Janice Fiamengo on feminism versus history:
After 1832, about one in five men had the right to vote. Almost half of adult males, though, were still not eligible to vote when they accepted the call to fight and die for their country in the First World War. It wasn't until 1918 that the right to vote was extended, not only to women - which of course we hear a great deal about - but to all men. So how can this be - that this part of the story is almost completely unknown? How come when we celebrate the extension of the franchise to women, we don't talk about its extension to poor and working class men?











Celebrate?
As a student of history, I applaud the clear and dispassionate presentation of facts. However, she's pretty much preaching to the choir.
If she wants to reach more people she needs to "jazz it up". A catchy background beat. Some more gruesome film clips. A little humor..... you know, some catchy tweets, picture of Catlyin Jenner voting, something like that. Come on folks. Let's give her some ideas to pump up the facts.
P.S. I am only being partly facetious.
I think the greatest social abomination of the era was perpetrated against in a collusion between suffrage fembos, temperance fembos and the Liberal government -
While our boys were away being shredded in WW1 trenches, with the lack of male vote they snuck though prohibition acts to close breweries and distilleries - dirty rotten back stabbing contempt to the men returning from the great war to toil on neglected farms and deal with amputations in the industrial east - and they couldn't even get a beer to quench their thirst or a rye whisky to sooth their pain. Ask yourself why women's movements always target anything that gives a man some small pleasure?
Once again proving there is nothing less liberal than a liberal and nothing progressive about progressivism. Feminism in all waves has ridden the crest of progressive/liberal trends which result in either social damage or gender polarization
Conversely you would never hear of a men's temperance movement or a Men's eugenics movement, or a Men's movement focused only on men's gender issues - primarily because we are not wired to be that petty.

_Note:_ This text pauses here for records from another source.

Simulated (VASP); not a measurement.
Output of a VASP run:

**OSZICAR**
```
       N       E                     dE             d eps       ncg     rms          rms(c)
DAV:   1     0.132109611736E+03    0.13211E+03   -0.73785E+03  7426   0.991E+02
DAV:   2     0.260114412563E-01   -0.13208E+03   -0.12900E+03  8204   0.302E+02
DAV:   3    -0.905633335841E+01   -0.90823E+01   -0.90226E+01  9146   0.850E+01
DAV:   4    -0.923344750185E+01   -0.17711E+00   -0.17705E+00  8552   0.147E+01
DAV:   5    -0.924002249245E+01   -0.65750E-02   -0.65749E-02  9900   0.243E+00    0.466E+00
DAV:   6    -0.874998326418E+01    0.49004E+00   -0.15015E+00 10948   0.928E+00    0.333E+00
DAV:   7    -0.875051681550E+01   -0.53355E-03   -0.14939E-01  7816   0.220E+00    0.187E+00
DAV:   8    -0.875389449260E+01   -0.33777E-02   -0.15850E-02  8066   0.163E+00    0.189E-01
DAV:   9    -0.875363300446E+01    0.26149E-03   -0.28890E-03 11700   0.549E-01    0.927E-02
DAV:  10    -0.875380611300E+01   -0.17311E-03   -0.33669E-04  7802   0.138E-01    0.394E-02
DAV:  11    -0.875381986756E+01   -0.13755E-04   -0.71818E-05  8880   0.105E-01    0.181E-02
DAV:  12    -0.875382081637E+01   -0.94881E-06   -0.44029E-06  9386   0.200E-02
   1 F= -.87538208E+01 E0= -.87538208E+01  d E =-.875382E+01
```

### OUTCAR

Until Vietnam, men in the US could still be drafted and not be eligible to vote. So it actually goes a lot further than the first World War still.
Good one! I too remember my own research into suffrage in Canada and the USA. One of the more shocking discoveries was the treatment of Irish men in what is now the Atlantic provinces of Canada. The current bleatings of outrage from the descendents of interned West Coast Japanese tend to diminish quite a bit when compared to that period in Canada's history. And there was the added benefit of not having the inhabitants of the Emerald isle bayoneting and raping their way across a quarter of the planet in order to please their Emperor god.
And speaking of enfranchisement and the Pacific Theatre of WW II, in George MacDonald Fraser’s book "Quartered Safe Out Here" is a passage about his experience during the Burma campaign where as a 19 year old Corporal he had to escort and ensure that his section voted in the 1945 UK election. The thing was that Fraser, despite being the non-com of his section and tasked with the responsibility of seeing that his men were escorted to the polls, was not of voting age, which at the time was 21.